The next night, Ella has to have dinner with her dad. Wearing a fancy dress. Obviously, this is not going to go well.
Sir Peter is drinking wine out of a pimpin' glass goblet. He holds it up so Ella can admire it, but she refuses to say anything beyond "it's pretty" since she knows he'll probably just sell it.
He thinks maybe she'll appreciate the goblet more if she sips wine from it. She starts to reach for it, then gets tripped up in her dress, and the goblet breaks and spills wine everywhere. D'oh.
Ella apologizes. Her dad snaps at her, then calms down and says they'll reconvene for dinner when they change their wine-stained clothes.
Sir Peter says it's his fault that she's grown up to be an oaf, since he neglected her (duh).
But this is going to have to change, since someday he'll want to take her into civilized company.
Ella protests that she doesn't like civilized company. Too bad—it might be important (for her dad) that civilized company like her. Therefore, off to finishing school with Ella.
She puts up a fight, but her dad lays down the law. See, he always gets his way, and things will go better for Ella if she doesn't fuss about it.
To Ella, Sir Peter seems like a carnival toy, a fist attached to a spring used to pummel puppets. (Something like this, maybe?) Ella doesn't know what'll happen if his spring uncoils, which is a scary thought. She relents.
Back in her room, Ella cuddles her dolls for comfort. Mandy comes in to give her tonic, a present, and some info about her presents.

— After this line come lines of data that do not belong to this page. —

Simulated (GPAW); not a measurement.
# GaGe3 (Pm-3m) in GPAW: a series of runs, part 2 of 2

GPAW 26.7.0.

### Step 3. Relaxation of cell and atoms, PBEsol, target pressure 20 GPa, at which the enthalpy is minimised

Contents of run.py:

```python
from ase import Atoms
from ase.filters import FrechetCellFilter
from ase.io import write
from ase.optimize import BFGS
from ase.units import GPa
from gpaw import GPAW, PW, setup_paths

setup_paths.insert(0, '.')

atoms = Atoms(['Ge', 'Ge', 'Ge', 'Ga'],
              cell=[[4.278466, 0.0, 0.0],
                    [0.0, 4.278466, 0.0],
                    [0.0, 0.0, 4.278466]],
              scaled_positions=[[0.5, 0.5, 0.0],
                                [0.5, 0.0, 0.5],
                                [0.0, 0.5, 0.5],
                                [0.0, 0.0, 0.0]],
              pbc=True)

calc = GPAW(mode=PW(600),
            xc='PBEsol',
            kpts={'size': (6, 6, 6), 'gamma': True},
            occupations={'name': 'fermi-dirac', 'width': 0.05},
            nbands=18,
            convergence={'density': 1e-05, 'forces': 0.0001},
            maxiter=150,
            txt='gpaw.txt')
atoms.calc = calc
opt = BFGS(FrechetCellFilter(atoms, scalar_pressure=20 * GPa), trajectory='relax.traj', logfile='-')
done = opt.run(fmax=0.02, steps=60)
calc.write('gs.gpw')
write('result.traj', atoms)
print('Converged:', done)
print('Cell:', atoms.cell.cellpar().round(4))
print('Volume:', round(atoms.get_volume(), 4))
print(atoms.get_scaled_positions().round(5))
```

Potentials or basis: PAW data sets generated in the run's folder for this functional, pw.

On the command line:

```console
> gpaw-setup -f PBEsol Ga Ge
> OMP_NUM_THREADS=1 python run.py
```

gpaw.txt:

First, the info: before Sir Peter married her mother, he was very sweet to her. He was also very poor. But now that he's rich, he's become kind of a jerk. Mandy cautions Ella to not let her father learn about the spell, since he'd use her.
Part one of the present is a book of fairy tales with beautiful illustrations.
Part two is her mom's necklace, a long woven thread of silver and pearls (made by gnomes). Mandy warns Ella to keep it hidden since it's valuable.